Getting to know our Custom Programs Director
We have an incredible team of staff here at the San Diego Diplomacy Council, without whom our programs and events wouldn’t be nearly so successful. In this series, we will be asking a few questions about the work and experiences of some of the Diplomacy Council’s key actors. Discover the faces behind the names, and the personalities that are the driving force of our success.
To start, we have our one-of-a-kind Custom Programs Director, Heidi Knuff. We were blessed with Heidi’s charismatic ways when she joined the Diplomacy Council five years ago. Since then, she has played an integral role in expanding our offerings and adding many brilliant tools to the Diplomacy Council’s toolbelt.
Heidi will soon be on to the next step of her career in international exchange, but before she departs SDDC, we were able to sit down with her to reflect on her time and experience. Our team will miss her dearly, but we wish her the very best as she embarks on the next chapter! She will always be a part of the SDDC family.
San Diego Diplomacy Council: Heidi! How are you? Thank you so much for agreeing to chat. I know how busy you are, despite the pause of our in-person programming. It’s been a while since we’ve been able to catch up face to face – how have you found the experience of working from home?
Heidi Knuff: I love it! It’s hectic, but it’s been a lot of fun (most of the time) homeschooling Luca, my second grader, during the day.
SDDC: Response. Ok, let’s start with the basics. Tell us about yourself. Where did you grow up?
HK: I am a San Diego native and have called San Diego home with the exception of two years in Boston. I’ve also spent a few summers in Guadalajara, Mexico, and Brighton, England. I love traveling. I’ve been to 39 countries and aim to travel to at least as many countries as my age – although I need a couple more to meet my current goal!
SDDC: 39 countries, what an achievement! Sounds like the travel bug got you good. What about closer to home – what can we find you doing on the weekend?
HK: One of my favorite things to do is ‘urban hiking’. I love setting out on foot without a firm destination to discover San Diego neighborhoods, restaurants, trails, and sights that I’ve never seen before.

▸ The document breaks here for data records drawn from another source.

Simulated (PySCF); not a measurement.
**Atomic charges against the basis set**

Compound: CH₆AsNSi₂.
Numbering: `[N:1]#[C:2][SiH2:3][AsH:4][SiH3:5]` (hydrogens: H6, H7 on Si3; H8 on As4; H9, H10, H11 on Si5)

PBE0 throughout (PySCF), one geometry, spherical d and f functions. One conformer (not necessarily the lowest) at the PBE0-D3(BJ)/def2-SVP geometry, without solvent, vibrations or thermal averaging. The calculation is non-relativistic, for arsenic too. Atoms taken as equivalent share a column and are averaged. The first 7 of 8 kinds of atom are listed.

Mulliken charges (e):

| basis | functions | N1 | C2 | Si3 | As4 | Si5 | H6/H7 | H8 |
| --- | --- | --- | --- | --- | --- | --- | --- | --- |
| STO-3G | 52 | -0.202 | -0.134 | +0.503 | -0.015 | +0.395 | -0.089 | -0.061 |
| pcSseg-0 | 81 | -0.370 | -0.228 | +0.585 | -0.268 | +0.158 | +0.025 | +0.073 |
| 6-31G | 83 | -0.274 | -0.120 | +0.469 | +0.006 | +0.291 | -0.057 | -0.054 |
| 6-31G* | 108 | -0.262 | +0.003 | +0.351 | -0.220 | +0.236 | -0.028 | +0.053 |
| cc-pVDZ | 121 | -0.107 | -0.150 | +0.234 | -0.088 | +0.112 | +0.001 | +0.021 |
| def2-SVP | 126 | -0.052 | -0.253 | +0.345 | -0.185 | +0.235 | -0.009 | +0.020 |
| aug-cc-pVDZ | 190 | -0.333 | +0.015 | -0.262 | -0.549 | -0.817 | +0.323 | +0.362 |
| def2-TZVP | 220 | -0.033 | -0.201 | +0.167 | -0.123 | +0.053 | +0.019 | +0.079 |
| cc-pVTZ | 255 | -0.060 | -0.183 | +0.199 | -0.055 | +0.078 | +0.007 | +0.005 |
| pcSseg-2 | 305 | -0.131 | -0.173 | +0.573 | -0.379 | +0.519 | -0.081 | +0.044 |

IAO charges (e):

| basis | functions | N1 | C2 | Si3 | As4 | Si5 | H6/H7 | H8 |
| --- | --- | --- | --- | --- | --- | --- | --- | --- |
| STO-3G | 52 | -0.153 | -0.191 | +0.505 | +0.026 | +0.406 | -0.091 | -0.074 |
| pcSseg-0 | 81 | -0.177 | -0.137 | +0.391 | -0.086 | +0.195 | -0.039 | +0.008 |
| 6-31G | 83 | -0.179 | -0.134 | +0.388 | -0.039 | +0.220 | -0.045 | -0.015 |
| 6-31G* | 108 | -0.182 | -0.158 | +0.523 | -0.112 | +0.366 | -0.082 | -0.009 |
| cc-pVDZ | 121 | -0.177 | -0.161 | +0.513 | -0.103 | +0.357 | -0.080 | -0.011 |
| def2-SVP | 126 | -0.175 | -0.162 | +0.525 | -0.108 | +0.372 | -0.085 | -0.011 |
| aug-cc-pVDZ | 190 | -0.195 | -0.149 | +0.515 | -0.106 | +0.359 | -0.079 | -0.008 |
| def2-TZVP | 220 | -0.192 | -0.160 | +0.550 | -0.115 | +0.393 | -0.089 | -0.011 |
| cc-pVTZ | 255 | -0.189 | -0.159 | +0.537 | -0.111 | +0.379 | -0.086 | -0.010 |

SDDC: Sounds like you’re a true adventurer. You’ve been with the Diplomacy Council for five years. What was it about SDDC that made you want to join the team?
HK: When I first learned about the San Diego Diplomacy Council, I was immediately impressed by the number of international visitors that SDDC hosts each month. Right away, I knew I wanted to be a part of it. I started as a contract worker, before joining as full-time staff.
SDDC: I agree, SDDC does very impressive work. 40 years and counting of hosting international delegates is no small achievement! Your title is Director of Custom Programs and Services. What exactly does this mean?
HK: I write grant proposals and design, implement, and oversee all of our non-IVLP programs. I manage about 15-20 programs per year which vary greatly from month-long business fellowships to protocol training sessions, outbound sports exchange programs to teacher training programs, and others. In this role, I collaborate with local and global partner organizations, develop and oversee budgets, and manage all program deliverables.
SDDC: Sounds like you’ve got your hands full! Yours doesn’t sound like the type of job you choose if you’re not passionate about the field. What was your thought process in deciding to work in international relations and diplomacy?
HK: My love of travel started when I was a kid. The more I traveled, the more I felt drawn to international relations. I also was a communication major. I enjoy debate and dialogue and believe in the power of sitting people down across a table to create understanding, so international relations and diplomacy feels like a natural fit for me.
SDDC: A love for travel is certainly a plus in this field. You’ve had such an interesting journey so far. If you could tell your Freshman self one thing, what would it be?
HK: I would tell my high school self not to worry too much about failure. I didn’t really fail much in high school, and I was proud of that. But ironically, it is through failure that you’re likely to experience the most growth and transformation. Once you fail, you realize it’s not as scary as it seems.
SDDC: That’s such great advice – I think we could all be reminded of the importance of failure. Growth and learning don’t stop when school ends, by any means, and I’m sure you’ve learned many great life lessons since then. Do you have a proudest achievement?
HK: Raising my 8-year-old son, Luca. He’s awesome!
SDDC: And growing up so fast! I know Luca’s almost as well-traveled as you are. What are some of the highlight travel destinations that you’ve been to, with or without Luca?
HK: My favorite travel destinations are those most different from my own life and culture – a Dalit village in India, a Santeria ceremony in Cuba, and a hill tribe village in North Thailand are standouts.
SDDC: Wow, those must have been so incredible to experience. Can you think of a particular instance that had a really positive influence on your life and how you see the world?
HK: Definitely spending a Semester at Sea. It broadened my world view and the trajectory of my life and career. It made me realize that we are all more alike than we are different. From that point forward, I couldn’t picture having a career that didn’t involve connecting people and promoting global understanding.
SDDC: What a unique experience – you would have truly been able to experience the world as your classroom. We’re so pleased that Semester at Sea bolstered your enthusiasm for diplomacy – it led you here! What’s your favorite thing about the Diplomacy Council?
HK: Definitely the international visitors I meet, and the opportunities I have to create and implement programs that I believe in, like our professional fellowship programs.
SDDC: Do you have a favorite memory with SDDC?
HK: Visiting a remote village in Laos with our high school volleyball players. One of them told me that the trip and the experience change her life and that she’ll never be the same.
SDDC: That trip looked like such a fantastic one. How rewarding to see your efforts pay off, and know that the players felt truly inspired by the experience. Heidi, one last question – what does the future hold for you?
HK: I don’t know. I’ve learned not to plan too much, but to instead take risks and enjoy the ride.